The Federal Deposit Insurance Corp. has threatened to order the first regulatory shutdown of a California thrift and loan since 1996.
Privately held Pacific Thrift and Loan Co. in Woodland Hills faced a Dec. 31 deadline to "sell enough voting shares or obligations" to be adequately capitalized.
Attempts to learn whether Pacific had met the deadline were unsuccessful, but an FDIC spokesman said Wednesday that the corrective- action order had not been withdrawn.
Corrective-action orders are used to "resolve problems at the least possible long-term loss to the institution," said the FDIC spokesman, David Barr. But shutdown could be ordered within 90 days of the Dec. 31 deadline if Pacific failed to show significant improvement, he said.
Pacific could satisfy the order by selling equity, assets-which totaled $182 million on Sept. 30-or deposits. And to avoid being shut down, it could also sell itself.
The company did not return repeated telephone calls this week and last week. Mr. Barr said the FDIC could release more information only after taking further action.
The corrective-action order, issued in November but made public only late last month, forbade Pacific to lend until its capital had risen to acceptable levels. Its risk-based capital ratio on Sept. 30 was 4.79%; the FDIC minimum is 8%.

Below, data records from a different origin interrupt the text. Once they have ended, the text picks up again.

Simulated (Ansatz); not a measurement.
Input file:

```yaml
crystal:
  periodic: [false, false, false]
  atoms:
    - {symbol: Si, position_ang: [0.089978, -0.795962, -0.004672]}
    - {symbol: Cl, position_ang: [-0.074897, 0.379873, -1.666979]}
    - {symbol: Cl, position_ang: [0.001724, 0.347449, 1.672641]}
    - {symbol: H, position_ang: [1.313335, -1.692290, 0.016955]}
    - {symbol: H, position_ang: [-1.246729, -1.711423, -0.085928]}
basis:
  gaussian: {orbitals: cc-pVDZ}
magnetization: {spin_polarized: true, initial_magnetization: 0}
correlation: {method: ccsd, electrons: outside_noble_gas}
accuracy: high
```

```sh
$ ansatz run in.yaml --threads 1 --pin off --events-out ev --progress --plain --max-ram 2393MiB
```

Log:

Pacific has been operating under a memorandum of understanding with the FDIC since last February. It lost $907,000 in the first nine months of 1998, after making $6.1 million in the comparable 1997 period. Return on equity plunged from 56.85% at the end of 1997 to minus-6.39% in last year's third quarter, according to the FDIC.
Thrift and loan companies, unique to California, lend and take deposits but typically do not offer such other basic services as checking accounts or safe deposit boxes.
The FDIC has shut down eight of the institutions since 1992.
The last was Torrance-based Commonwealth Thrift and Loan.